The neo-theo-corpocon worldview. First, Steve Benen at TPM commenting on Melanie Morgan's response to Naomi Wolf's comments on the damage done by Bush's Iraq policy and how it reflects the worldview of right-wing radicals:
This description may sound hyperbolic, but a surprising number of high-profile conservative voices actually believe that we're this close to an invasion and the replacement of our constitutional system with a radical Muslim theocracy. If you disagree -- about the nature of Islam, or the war in Iraq, or the president's national security policies, etc. -- then you are necessarily helping advance the Islamists' drive for international hegemony.
It's precisely why Morgan, instead of responding to Wolf's substantive points, quickly leapt to her reflexive conclusion: criticizing the president will contribute to the downfall of the United States and the imposition of sharia law.
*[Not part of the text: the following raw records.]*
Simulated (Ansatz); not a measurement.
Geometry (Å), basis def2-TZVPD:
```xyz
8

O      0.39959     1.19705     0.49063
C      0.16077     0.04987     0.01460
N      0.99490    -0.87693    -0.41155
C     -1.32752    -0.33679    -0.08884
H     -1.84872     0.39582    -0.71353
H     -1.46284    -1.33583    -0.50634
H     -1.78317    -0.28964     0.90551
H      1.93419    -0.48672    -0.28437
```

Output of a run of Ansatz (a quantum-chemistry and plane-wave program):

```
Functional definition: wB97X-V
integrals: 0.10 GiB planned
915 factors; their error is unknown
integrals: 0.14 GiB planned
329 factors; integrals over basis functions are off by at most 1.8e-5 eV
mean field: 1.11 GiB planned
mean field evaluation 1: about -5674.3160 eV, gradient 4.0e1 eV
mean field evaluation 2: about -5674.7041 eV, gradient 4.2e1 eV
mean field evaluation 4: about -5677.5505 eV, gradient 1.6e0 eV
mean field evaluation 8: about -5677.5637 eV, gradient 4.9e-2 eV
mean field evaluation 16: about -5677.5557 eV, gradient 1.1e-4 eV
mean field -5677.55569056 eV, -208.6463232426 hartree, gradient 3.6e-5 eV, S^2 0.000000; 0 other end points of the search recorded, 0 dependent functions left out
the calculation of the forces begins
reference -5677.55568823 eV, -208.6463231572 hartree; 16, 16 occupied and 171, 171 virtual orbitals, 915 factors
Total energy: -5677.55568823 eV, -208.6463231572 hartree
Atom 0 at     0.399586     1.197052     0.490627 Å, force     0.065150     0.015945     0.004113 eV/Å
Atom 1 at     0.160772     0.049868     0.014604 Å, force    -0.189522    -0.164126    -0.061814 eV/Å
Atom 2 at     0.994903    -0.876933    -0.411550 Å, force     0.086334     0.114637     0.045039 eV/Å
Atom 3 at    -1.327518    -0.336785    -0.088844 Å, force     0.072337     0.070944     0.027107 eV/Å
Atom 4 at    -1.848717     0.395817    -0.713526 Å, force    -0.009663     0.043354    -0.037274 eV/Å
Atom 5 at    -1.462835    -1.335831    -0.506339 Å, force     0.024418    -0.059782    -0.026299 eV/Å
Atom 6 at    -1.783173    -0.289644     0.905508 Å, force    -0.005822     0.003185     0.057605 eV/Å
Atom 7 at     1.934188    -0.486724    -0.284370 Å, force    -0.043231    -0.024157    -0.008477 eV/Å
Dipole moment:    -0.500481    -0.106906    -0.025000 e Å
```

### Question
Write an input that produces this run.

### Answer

Granted, Morgan is out there even by right-wing standards (she seems to be sort of an Ann Coulter on Stoli), but Benen follows up with a post on Victor Davis Hanson's reaction to Congressional critics of the policy:
[I]t is hard to recall of any war in our history -- the Vietnam hysteria aside -- that a sitting Senate majority leader declared it lost in the middle of hostilities. We have not previously witnessed senior opposition senators alleging that their own American servicemen were analogous to Nazis, Stalinists, Cambodian mass murders, Saddam's Baathist killers, or engaging in habitual terrorizing and killing of innocent civilians.
Hanson's overstating his case, of course, but the core of it is that someone has dared to criticize the Leader's war. The flaw in Hanson's lead-in is, of course, that no other war in American history, the Vietnam debacle aside, lost support so rapidly once the truth of it became known. As far as support for Iraq goes, we're talking about an extremist position.
Josh Marshall posts a comment from a reader:
Re 'You're going to look super in a burka': I think this makes sense mainly if you consider that unilateralism is in many ways the flip side of isolationism. To an awful lot of people in places like, say, West Texas [I once lived there], the outside world is seen as a vague, threatening place, full of people who want what we've got. First it was the Nazis, then the Communists, and now the Islamists; they all blur into a single, malignant Other, who need to be stopped well short of our shores [Throw in the Trilateral Commission and the international bankers for good measure]. I recall teaching history in WTX and having to explain to a student that Nazis and Communists weren't the same people; he actually thought they were, and he was a smart guy!
Just to see the depth to which this idea permeates the right, see this piece by Roger Simon, linking support for same-sex marriage to the War on Terror. Seriously!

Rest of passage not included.